Hive Streaming

Supported pipeline types:
  • Data Collector

The Hive Streaming destination writes data to Hive tables stored in the ORC (Optimized Row Columnar) file format.

The Hive Streaming destination requires Hive version 0.13 or later. Before you use the destination, verify that your Hadoop implementation supports Hive Streaming.

When configuring Hive Streaming, you specify the Hive metastore and a bucketed table stored in the ORC file format. You define the location of the Hive and Hadoop configuration files and optionally specify additional required properties. By default, the destination creates new partitions as needed.

Hive Streaming writes data to the table based on the matching field names. You can defining custom field mappings that override the default field mappings.

Before you use the Hive Streaming destination with the MapR library in a pipeline, you must perform additional steps to enable Data Collector to process MapR data. For more information, see MapR Prerequisites.

Hive Properties and Configuration Files

You can configure Hive Streaming to use Hive and Hadoop configuration files and additional properties:
Configuration files
The following configuration files are required for the Hive Streaming destination:
  • core-site.xml
  • hdfs-site.xml
  • hive-site.xml
To use the configuration files:
  1. Store the files or a symlink to the files in the Data Collector resources directory or elsewhere in a path local to the Data Collector.
  2. If the files are stored in the resources directory, specify a relative path to the files in the stage. If the files are stored outside of the resources directory, specify an absolute path to the files.
    Note: For a Cloudera Manager installation, Data Collector automatically creates a symlink to the files named hive-conf. Enter hive-conf for the location of the files in the stage.
Individual properties
You can configure individual Hive properties in the destination. To add a Hive property, specify the exact property name and the value. The destination does not validate the property names or values.
Note: Individual properties override properties defined in the configuration files.
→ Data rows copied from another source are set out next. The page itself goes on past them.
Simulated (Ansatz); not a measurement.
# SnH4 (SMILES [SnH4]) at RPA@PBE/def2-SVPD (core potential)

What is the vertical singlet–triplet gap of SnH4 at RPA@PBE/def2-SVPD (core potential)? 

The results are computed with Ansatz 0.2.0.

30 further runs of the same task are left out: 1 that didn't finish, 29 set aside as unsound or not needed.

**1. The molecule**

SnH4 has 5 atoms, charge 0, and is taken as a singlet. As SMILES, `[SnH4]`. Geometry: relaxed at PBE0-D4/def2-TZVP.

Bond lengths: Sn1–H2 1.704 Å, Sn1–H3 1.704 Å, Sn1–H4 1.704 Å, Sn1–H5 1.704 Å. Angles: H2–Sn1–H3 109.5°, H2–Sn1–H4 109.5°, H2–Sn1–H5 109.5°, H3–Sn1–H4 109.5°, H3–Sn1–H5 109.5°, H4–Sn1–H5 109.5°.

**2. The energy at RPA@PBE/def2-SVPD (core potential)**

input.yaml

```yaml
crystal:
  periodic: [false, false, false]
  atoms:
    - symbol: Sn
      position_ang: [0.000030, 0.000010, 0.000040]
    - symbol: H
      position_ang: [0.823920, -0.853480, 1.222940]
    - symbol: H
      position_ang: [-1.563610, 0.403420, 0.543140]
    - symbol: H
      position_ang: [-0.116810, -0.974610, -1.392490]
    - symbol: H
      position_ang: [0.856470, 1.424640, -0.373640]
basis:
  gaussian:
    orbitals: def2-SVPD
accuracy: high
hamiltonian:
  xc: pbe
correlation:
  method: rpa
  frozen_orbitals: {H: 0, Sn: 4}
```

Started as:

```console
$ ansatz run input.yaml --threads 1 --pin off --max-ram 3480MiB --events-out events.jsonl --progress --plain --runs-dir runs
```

Configuring a Hive Streaming Destination

Use the Hive Streaming destination to write data to Hive:
  1. In the Properties panel, on the General tab, configure the following properties:
    General Property Description
    Name Stage name.
    Description Optional description.
    Stage Library Library version that you want to use.
    Required Fields Fields that must include data for the record to be passed into the stage.
    Tip: You might include fields that the stage uses.

    Records that do not include all required fields are processed based on the error handling configured for the pipeline.

    Preconditions Conditions that must evaluate to TRUE to allow a record to enter the stage for processing. Click Add to create additional preconditions.

    Records that do not meet all preconditions are processed based on the error handling configured for the stage.

    On Record Error Error record handling for the stage:
    • Discard - Discards the record.
    • Send to Error - Sends the record to the pipeline for error handling.
    • Stop Pipeline - Stops the pipeline.
  2. On the Hive tab, configure the following properties:
    Hive Property Description
    Hive Metastore Thrift URL Thrift URI for the Hive metastore. Use the following format:

    The port number is typically 9083.

    Schema Hive schema.
    Table Bucketed Hive table stored in as an ORC file.
    Hive Configuration Directory

    Absolute path to the directory containing the Hive and Hadoop configuration files. For a Cloudera Manager installation, enter hive-conf.

    The destination uses the following configuration files:
    • core-site.xml
    • hdfs-site.xml
    • hive-site.xml
    Note: Properties in the configuration files are overridden by individual properties defined in this destination.
    Field to Column Mapping

    Use to override the default field to column mappings.

    By default, fields are written to columns of the same name.

    Create Partitions Automatically creates partitions when needed. Used for partitioned tables only.
  3. On the Advanced tab, optionally configure the following properties:
    Advanced Property Description
    Transaction Batch Size The number of transactions to request in a batch for each partition in the table. For more information, see the Hive documentation.

    Default is 1000 transactions.

    Buffer Limit (KB) Maximum size of the record to be written to the destination. Increase the size to accommodate larger records.

    Records that exceed the limit are handled based on the error handling configured for the stage.

    Hive Configuration

    Additional Hive properties to use. Using simple or bulk edit mode, click the Add icon and define the property name and value.

    Use the property names and values as expected by Hive.